Where the curve of x^2 - 4x + 5 = 0 intercepts the y-axis, x = 0.

=> y = 0 - 0 + 5 = 5

The y-intercept is (0,5)

When the curve intercepts the x-axis, y= 0

=> x^2 - 4x + 5 = 0

Here we see that (-4)^2 < 4*a*c, the curve does not intersect the x-axis.

**The y-intercept is (0, 5).**

y= x^2 - 4x + 5

We need to find y and x intercepts.

y-intercepts are the points such that the graph meets the y-axis.

==> x = 0

==> y= 5

Then y-intercept is ( 0, 5)

Now we will find x-intercepts.

==> y= 0

==> x^2 - 4x + 5 = 0

==> We notice that there are no real roots for the equation.

Then the graph does not intersect with the x-axis.

**Then the only intercept is the point ( 0, 5)**

The intercepts of y= x^2 -4x + 5 have to be determined.

At the point where the curve meets the x-axis, the value of the y-coordinate is 0.
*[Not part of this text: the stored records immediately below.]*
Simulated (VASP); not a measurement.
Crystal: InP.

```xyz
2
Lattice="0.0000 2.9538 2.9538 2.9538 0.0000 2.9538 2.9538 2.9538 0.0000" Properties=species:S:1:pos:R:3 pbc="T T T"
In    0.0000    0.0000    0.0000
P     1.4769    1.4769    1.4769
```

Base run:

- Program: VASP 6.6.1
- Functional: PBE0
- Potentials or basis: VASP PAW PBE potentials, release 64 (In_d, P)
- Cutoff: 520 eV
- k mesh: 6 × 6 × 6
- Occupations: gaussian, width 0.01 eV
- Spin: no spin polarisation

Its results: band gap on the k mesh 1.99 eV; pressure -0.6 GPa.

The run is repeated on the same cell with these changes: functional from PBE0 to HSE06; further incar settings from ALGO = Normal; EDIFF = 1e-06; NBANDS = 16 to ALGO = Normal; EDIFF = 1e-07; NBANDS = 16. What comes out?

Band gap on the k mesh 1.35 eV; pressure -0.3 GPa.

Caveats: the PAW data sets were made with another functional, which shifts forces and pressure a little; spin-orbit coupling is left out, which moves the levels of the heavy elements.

The equation x^2 - 4x + 5 = 0 has to be solved to determine the x-intercepts.

But the equation x^2 - 4x + 5 = 0 does not have any real roots as (-4)^2 - 4*1*5 = -4 which is negative.

The curve does not intersect the x-axis.

At the point where it meets the y-axis, the x coordinate is 0. This gives y = 0 - 0 + 5 = 0

The y intercept of the curve is 5.